By Cliff Peale
The Cincinnati Enquirer
The Fine Arts Fund raised $10,003,550 in its 2003 campaign, 7.5 percent more than last year.
"This is a vote of confidence for the arts in Cincinnati," campaign chairman A.G. Lafley, chairman and chief executive of Procter & Gamble Co., said.
In a difficult economy that has arts groups across the country slashing budgets, the largest-ever campaign easily beat its $9.6 million goal.
GE Aircraft Engines in Evendale produced 195 leadership gifts of $1,500 or more, with P&G totaling 103. P&G's was the biggest campaign, totaling $1.7 million from the company and employees.
Arts supporters said the campaign could build momentum for a critical spring, including openings of the new Contemporary Arts Center and the Cincinnati wing of the Cincinnati Art Museum.
"It's the one thing in this town that is certifiably unbroken," said Ed Stern, producing artistic director of the Playhouse in the Park
The City of Cincinnati just approved $2.2 million in arts funding, and there are proposals to establish an umbrella arts group for the region, one that would help market institutions not in the Fine Arts Fund, such as the Cincinnati Museum Center.

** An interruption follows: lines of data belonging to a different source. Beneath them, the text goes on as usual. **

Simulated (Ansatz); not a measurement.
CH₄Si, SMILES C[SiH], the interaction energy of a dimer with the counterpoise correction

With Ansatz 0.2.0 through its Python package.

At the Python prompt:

The Fine Arts Fund includes eight large arts groups and nine smaller groups. It will announce allocation of the money this summer. Last year, the Cincinnati Symphony Orchestra was the biggest recipient with $2.8 million.
Gifts were as small as $24,350 for the Cincinnati Chamber Orchestra.
Lafley said gifts from individuals, big and small companies were up across the board.
"We didn't have to twist any arms," he said. "And I did not write a check at the end."